Although Cincinnati’s two papers, the morning Enquirer and the evening Post & Times-Star, both belong to the Scripps-Howard chain, they stand about as far apart as they can get. Each has its own plant, its own staff and even its own editorial course. In 1958, for example, the Enquirer endorsed Republican C. William O’Neill for Ohio Governor, while the Post plumped for Democrat Mike Di Salle. Separation was part of a calculated Scripps-Howard effort to allay suspicions of monopoly, and to demonstrate that competition can flourish even in a one-ownership newspaper town. Last week Scripps-Howard’s Ohio stronghold was under Government siege. In a suit filed in Federal District Court in Cincinnati, the U.S. Department of Justice’s antitrust division demanded that the Enquirer be severed from Scripps-Howard’s 18-paper chain.

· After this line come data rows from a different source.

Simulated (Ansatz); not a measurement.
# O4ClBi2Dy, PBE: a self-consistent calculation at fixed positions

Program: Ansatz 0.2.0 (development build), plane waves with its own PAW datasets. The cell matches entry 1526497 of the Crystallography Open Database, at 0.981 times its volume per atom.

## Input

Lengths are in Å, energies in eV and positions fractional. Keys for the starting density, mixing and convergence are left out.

Monopoly by Circumstance. To Scripps-Howard’s executives, Cincinnati had seemed almost the last place where the Justice Department might have been expected to strike. The chain had established its Cincinnati monopoly quite by chance. In 1956, it owned only one of the city’s three competing dailies, the Post. Then the Enquirer, which had been bought from the estate of the paper’s publisher by Enquirer employees, went back on the auction block. Scripps-Howard’s bid topped that of Cincinnati’s other evening paper, the independently owned Times-Star. In 1958, the Times-Star, which was losing money at the rate of $1,000,000 a year, sold out to the Post and vanished into its masthead.
Scripps-Howard was thoroughly aware of the implications of its newest monopoly and set out to discourage the possibility of any Government suit. The Enquirer’s five-man voting trust, set up by employees in 1952 to manage the paper, was perpetuated; the chain contented itself with a minority representation of two. The chain editorials that went out from New York to all Scripps-Howard papers were not even sent to the Enquirer; the chain insigne, a lighthouse, did not shine from its pages. Only last week the Enquirer extended by ten years the lease on its plant at 617 Vine Street—which was not due to expire until 1967.
The Enemy. In challenging Scripps-Howard’s monopoly in Cincinnati, the Justice Department passed over many likelier locales for an antitrust suit. Newspaper monopolies have become the rule rather than the exception in the U.S. Competition exists in only 52 of the 1,434 towns that publish daily newspapers. And where competition has vanished by merger, it has rarely been permitted to survive in spirit, as it does in Cincinnati. In Memphis, for example, another Scripps-Howard monopoly town, the two papers share the same plant and the same ad salesmen.
Then why Cincinnati? Why did the Government wait eight years to file its trustbusting suit? Officially, the Justice Department was not saying, but its strategy seemed clear. “Cincinnati is a practical suit because the papers are easily separable,” said a Justice spokesman. “You can get better practical relief.” What this meant was that in most newspaper mergers, the two joined papers produce so hopeless a tangle—in both production and finance—that even a victorious antitrust suit cannot sort it out.
The Justice Department also hinted that its interest in Scripps-Howard’s Cincinnati monopoly had been revived by a recent “citizen’s complaint”—presumably from someone who had convinced Washington that the chain’s dominance in Cincinnati operated in restraint of trade. As far as the city’s two papers are concerned, it will be a difficult charge to prove. “The situation here is as competitive as I can make it,” said Post Editor Dick Thornburg. “If I could keep the Enquirer from getting the weather, I’d do it.” Nor was his sentiment peculiar to the brass. Said a Post reporter: “We work hard to clobber the Enquirer, and we do. As far as I’m concerned, it’s the enemy.” The “practical relief” logic of the Justice Department, however, suggested that Scripps-Howard might have been less vulnerable in Cincinnati if its two papers had not been so separate.